Jeffrey Walton wrote:
This fixes the issue for GCC 3.1 (Fedora 1) and GCC 3.3 (Ubuntu 4).

I don't see how that patch could fix the issue for GCC 3.1, since it simply changes a test to check for GCC 3.4 instead of 3.3, so GCC 3.1 should behave the same regardless of whether the patch is installed.

for file in $(find "$PWD" -name '*.h')
do
     if [[ ! -f "$file" ]]; then
         continue
     fi

     sed -e 's|__GNUC_PREREQ (3, 3)|__GNUC_PREREQ (3, 4)|g' "$file" >
"$file.fixed"
     mv "$file.fixed" "$file"
done

I don't know if the issue is present in GCC 3.4.

The only instance of '__GNUC_PREREQ (3, 3)' is the one in lib/cdefs.h, so I assume that's the only thing causing you problems. The '__GNUC_PREREQ (3, 3)' comes straight from glibc misc/sys/cdefs.h (installed as /usr/include/sys/cdefs.h on my platform). So if there's a problem here, presumably the problem is also in current glibc.

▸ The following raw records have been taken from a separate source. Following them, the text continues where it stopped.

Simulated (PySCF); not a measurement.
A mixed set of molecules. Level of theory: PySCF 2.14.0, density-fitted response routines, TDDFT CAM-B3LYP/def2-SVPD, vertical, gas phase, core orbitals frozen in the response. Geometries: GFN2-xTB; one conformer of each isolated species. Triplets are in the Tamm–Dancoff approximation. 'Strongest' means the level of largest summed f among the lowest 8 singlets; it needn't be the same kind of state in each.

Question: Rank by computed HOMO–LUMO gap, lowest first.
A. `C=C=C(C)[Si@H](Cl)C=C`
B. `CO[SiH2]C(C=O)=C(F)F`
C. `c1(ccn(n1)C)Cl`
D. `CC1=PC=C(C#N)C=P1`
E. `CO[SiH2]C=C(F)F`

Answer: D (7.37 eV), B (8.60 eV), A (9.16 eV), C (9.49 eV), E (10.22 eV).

Can you investigate why current glibc's approach does not work for you, whereas old-fashioned glibc does? For example, what does /usr/include/sys/cdefs.h look like on these older platforms, and why do their definitions of __THROW work when Gnulib's doesn't?

As Bruno says, these ancient systems are low priority for Gnulib, but if we know why the fix is a good one we can install it (and I assume propagate the fix back to glibc....).